Funding for nonprofits is entering a new era. You’re right. We need to develop guidelines for grants/loans that spells out what happens if an organization changes its structure (investment reverts to market-rate loans?). We also need to think ahead, about other possibilities, such as becoming an L3C or what happens to investors if the change goes the other way, from B-corp, say, to nonprofit? We don’t want to make it more difficult for organizations to adapt to change, just more transparent and thoughtful.

Posted by Lucy Bernholz  |   August 28, 2011 at 12:37 PM

Brad - two other relatively recent, and significant examples - couchsurfing and TRUSTe. Big VC money raised on original NPO structure. And, I'd argue, the wave of healthcare conversions of 1990s was precedent setting for this.


Posted by JRandomF  |   September 07, 2011 at 12:04 AM

This isn't all that new as a test case: these kinds of things happen all the time. It's just higher profile than most. As you point out, Brad, the line between nonprofit and for-profit social enterprises is a thin one: we shouldn't be surprised that ventures move from one side of the line to the other.
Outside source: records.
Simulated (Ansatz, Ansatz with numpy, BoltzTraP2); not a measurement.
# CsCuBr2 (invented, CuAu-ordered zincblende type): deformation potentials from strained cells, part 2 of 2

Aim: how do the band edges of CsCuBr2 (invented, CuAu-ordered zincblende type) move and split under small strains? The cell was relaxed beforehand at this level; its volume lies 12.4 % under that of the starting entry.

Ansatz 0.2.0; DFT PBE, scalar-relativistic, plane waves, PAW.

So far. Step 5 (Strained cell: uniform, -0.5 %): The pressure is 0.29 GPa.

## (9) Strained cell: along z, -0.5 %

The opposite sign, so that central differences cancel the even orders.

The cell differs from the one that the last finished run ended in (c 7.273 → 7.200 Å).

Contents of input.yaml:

I think there should be a presumption here of good will and judgment until proven otherwise. I think it's fair to assume that Jumo was not set up as a nonprofit or funded with grants with the a for-profit exit as the goal. The real question is not what was the case at founding or funding: it was the case when a decision had to be made. I bet it just might be that the decision was between Jumo failing in a blaze of glory or a smooth transition to Good (and Jumo disappearing gracefully or being reinvigorated with for-profit funding).

I've been through one of these deals: I was the CEO of a successful nonprofit social enterprise that sold out to a for-profit. We had to sell both our board of directors and the Attorney General of California that this was a good deal for society. Our case was that before the deal you had a single underfunded social enterprise inside a nonprofit. The for-profit buyer promised to invest more money in the venture and help a lot more disadvantaged people. The for-profit held up its side of the bargain.

And, the nonprofit that received the $5 million in proceeds? You know it today as Benetech. I think we held up our side of the bargain too!

I would presume the board and the AG involved (as Lucy points out, this became important in the health care conversions to ensure society got a good deal) made the best decision they could. I'm sure we'll learn more when the 990 comes out.

I suggest that we trust, but verify.

Posted by Bradford Smith  |   September 09, 2011 at 09:35 AM

You make a lot of good points Jim and Benetech is one of the great "shapeshifting" success stories. My post was more to raise the questions and frame the issues for foundations as they find themselves in the role of venture capitalists --intentionally or un-. Trust is always my first option, but I suppose because of the nature of the JUMO-GOOD deal, there is very little transparency about this one. The deal is announced, perhaps to plug a leak, promoted as a something great, but no details can be released. And GOOD itself is a privately held company, with a beautiful website that contains no information about its governance or financial structure. There is a link there to a Wikipedia entry that has been flagged because "it is written like an advertisement and needs to be re-written from a neutral point of view." The Attorney General may know exactly how to value the intellectual property developed by JUMO -- source code, user profiles, clck-through data, etc.-- while operating as a 501(c)(3) organization. Then again in New York -- the home to decidely unsocial entrepreneurs like Bernie Madoff and the too-big-to-fail investment banks -- the AG has bigger fish to fry. As you say, trust but verify, assuming we ever have the information to do so.